Surface Modification and Coherence in Lithium Niobate SAW Resonators

TL;DR

This paper investigates how surface treatments affect the coherence of lithium niobate SAW resonators at cryogenic temperatures, revealing complex relationships between surface quality and decoherence mechanisms.

Contribution

It provides a detailed experimental analysis of surface modification effects on resonator coherence, highlighting unexpected correlations between surface quality and TLS density.

Findings

Surface treatments can alter TLS density in lithium niobate resonators.

Improved surface quality does not always correlate with reduced TLS density.
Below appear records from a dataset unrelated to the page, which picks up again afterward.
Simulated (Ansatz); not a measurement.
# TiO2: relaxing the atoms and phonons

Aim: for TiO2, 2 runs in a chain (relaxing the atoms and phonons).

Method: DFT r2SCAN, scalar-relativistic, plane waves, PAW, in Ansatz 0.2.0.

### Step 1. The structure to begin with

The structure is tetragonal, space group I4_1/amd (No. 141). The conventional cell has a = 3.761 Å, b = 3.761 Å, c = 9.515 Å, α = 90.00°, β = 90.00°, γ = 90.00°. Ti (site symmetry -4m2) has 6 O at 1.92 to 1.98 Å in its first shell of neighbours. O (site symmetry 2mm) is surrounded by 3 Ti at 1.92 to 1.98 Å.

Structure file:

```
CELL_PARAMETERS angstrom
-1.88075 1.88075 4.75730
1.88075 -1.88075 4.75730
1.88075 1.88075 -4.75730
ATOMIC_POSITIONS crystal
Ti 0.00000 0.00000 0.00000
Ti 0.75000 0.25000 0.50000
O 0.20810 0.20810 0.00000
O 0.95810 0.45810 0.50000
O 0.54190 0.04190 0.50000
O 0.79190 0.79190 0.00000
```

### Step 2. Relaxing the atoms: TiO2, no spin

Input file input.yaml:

Surface modification techniques influence decoherence mechanisms in quantum acoustic devices.

Abstract

Lithium niobate is a promising material for developing quantum acoustic technologies due to its strong piezoelectric effect and availability in the form of crystalline thin films of high quality. However, at radio frequencies and cryogenic temperatures, these resonators are limited by the presence of decoherence and dephasing due to two-level systems. To mitigate these losses and increase device performance, a more detailed picture of the microscopic nature of these loss channels is needed. In this study, we fabricate several lithium niobate acoustic wave resonators and apply different processing steps that modify their surfaces. These treatments include argon ion sputtering, annealing, and acid cleans. We characterize the effects of these treatments using three surface-sensitive measurements: cryogenic microwave spectroscopy measuring density and coupling of TLS to mechanics, x-ray photoelectron spectroscopy and atomic force microscopy. We learn from these studies that, surprisingly, increases of TLS density may accompany apparent improvements in the surface quality as probed by the latter two approaches. Our work outlines the importance that surfaces and fabrication techniques play in altering acoustic resonator coherence, and suggests gaps in our understanding as well as approaches to address them.